When Auckland's volcanic field next erupts it will look something like this. The picture is the creation of scientists and animators for Volcanoes, a new permanent exhibition at Auckland Museum.
Scientists who worked on the exhibition say an eruption is likely to come from a new volcano, rather than a known one such as Rangitoto.
It will be at a random location, as the molten rock finds the easiest route to the surface.
The exhibition, which opens today, may be fictional, but scientists say an eruption in Auckland is a matter of when, not if.
The good news: that is not likely to be any time soon. Auckland has a big volcanic eruption every 5000 years on average and the last one was Rangitoto, about 600 years ago.
Most people in the region will have to be evacuated but monitors will give a warning of "days to weeks" before the eruption, says Auckland University's head of geology, Ian Smith, who was involved in the early stages of the display.
The highlight of the exhibition is the chance to witness an eruption in the harbour from the lounge of a fictitious home in St Heliers.

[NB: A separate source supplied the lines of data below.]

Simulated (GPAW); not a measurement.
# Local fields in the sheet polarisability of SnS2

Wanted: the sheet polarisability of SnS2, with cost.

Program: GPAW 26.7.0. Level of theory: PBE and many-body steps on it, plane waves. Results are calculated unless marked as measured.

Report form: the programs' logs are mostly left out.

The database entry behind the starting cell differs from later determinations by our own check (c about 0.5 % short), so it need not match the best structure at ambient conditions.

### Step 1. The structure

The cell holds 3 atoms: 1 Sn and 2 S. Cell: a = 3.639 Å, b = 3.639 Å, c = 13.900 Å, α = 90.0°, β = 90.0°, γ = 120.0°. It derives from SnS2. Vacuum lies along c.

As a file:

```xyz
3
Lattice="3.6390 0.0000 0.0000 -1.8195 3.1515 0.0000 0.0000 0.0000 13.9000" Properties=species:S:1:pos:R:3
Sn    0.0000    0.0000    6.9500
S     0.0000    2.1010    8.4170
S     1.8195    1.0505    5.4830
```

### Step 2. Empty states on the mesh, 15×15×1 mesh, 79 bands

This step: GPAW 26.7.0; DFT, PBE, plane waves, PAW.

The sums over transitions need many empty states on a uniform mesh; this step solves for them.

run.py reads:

The six-minute sequence has the lounge's television displaying "breaking news" while through the window smoke begins to rise from the harbour. Lights flash, the house shakes and the broadcast dies as the eruption sends debris kilometres into the sky.
Shock waves from an eruption will break windows and flatten buildings, fiery fountains of lava will set structures and trees ablaze, and base surges - a ground-hugging, deadly mixture of steam and solid particles - will envelop everything within a 5km radius. All that on Day One.
Yesterday residents of St Heliers thought the display a little too close to home. However, Sue Wilson said the exhibition would be useful. "If anything does happen we should be ready for it."